Sanders campaign, New York officials cry foul after New York voters report issues

Bernie Sanders and Hillary Clinton

(CNN)– Bernie Sanders’ campaign on Tuesday called reports of voting irregularities in New York state “a disgrace” as local officials rushed to condemn the city Board of Elections for stripping more than 125,000 Democratic voters from the rolls.

“It is absurd that in Brooklyn, New York — where I was born, actually — tens of thousands of people as I understand it, have been purged from the voting rolls,” Sanders said during an evening campaign rally at Penn State University.

In an email to CNN, Sanders spokesman Karthik Ganapathy called the state’s handling of the primary a “shameful demonstration.”

“From long lines and dramatic understaffing to longtime voters being forced to cast affidavit ballots and thousands of registered New Yorkers being dropped from the rolls, what’s happening today is a disgrace,” he said.

Election Justice USA, a voter rights organization, told CNN it will go to Federal District Court in Brooklyn on Wednesday morning as part of an effort to have provisional ballots from voters disenfranchised by the Board of Elections counted before the primary results are certified.

Earlier in the day, a federal judge denied a temporary restraining order filed by the group that would have opened the polls to New York Democrats claiming they were unlawfully listed as Republican or unaffiliated.

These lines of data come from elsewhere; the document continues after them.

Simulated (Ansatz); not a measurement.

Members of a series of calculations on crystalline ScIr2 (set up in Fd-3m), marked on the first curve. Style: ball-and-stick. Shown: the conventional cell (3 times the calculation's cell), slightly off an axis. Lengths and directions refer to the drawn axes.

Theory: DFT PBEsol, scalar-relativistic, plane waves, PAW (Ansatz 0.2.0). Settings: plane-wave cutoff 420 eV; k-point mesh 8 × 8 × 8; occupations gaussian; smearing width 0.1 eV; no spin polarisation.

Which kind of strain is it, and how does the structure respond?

A little before the polls here closed at 9 p.m., the polling site coordinator at Brooklyn Borough Hall estimated that about 10% of those who showed up to vote on Tuesday were previously removed by the board of elections. More than 2,800 people had voted at the location.

New York Mayor Bill de Blasio, a Hillary Clinton supporter, called for major reforms to the Board of Elections as a series of snafus continued to bubble up, including reports of the errant “purge” in Brooklyn.

“It has been reported to us from voters and voting rights monitors that the voting lists in Brooklyn contain numerous errors, including the purging of entire buildings and blocks of voters from the voting lists,” de Blasio said in a statement Tuesday calling on the board to “reverse that purge.”

“The perception that numerous voters may have been disenfranchised undermines the integrity of the entire electoral process and must be fixed,” he said.

Speaking to CNN on Tuesday night, Board of Elections Executive Director Michael Ryan pushed back against the growing criticism, saying, “We’re not finding that there were issues throughout the city that are any different than what we experience in other elections.”

Of the 126,000 Democratic voters taken off from the rolls in Brooklyn, Ryan said 12,000 had moved out of borough, while 44,000 more had been placed in an inactive file after mailings to their homes bounced back. An additional 70,000 were already inactive and, having failed to vote in two successive federal elections or respond to cancel notices, were removed.

“Since the eyes and ears of the world are on New York, issues that are relatively routine for any election are receiving greater scrutiny,” he added.

In pledging to audit the board, the office of New York City Comptroller Scott Stringer issued a much stricter verdict.

“The people of New York City have lost confidence that the Board of Elections can effectively administer elections and we intend to find out why the BOE is so consistently disorganized, chaotic and inefficient,” he said.

The Clinton campaign had no immediate comment when asked by CNN.

New York Attorney General Eric Schneiderman’s voter complaint hotline received more than 1,000 complaints throughout the day, Schneiderman’s office said in a statement. The same office, he added, had heard only around 150 on the day of the 2012 general election.

In a statement out Wednesday, Schneiderman said, “I am deeply troubled by the volume and consistency of voting irregularities, both in public reports and direct complaints to my office’s voter hotline.”

Schneiderman said his office was starting “inquiries in additional areas of the State where voting irregularities appeared unusually high.”

“Voting is the cornerstone of our democracy, and if any New Yorker was illegally prevented from voting, I will do everything in my power to make their vote count and ensure that it never happens again,” he said.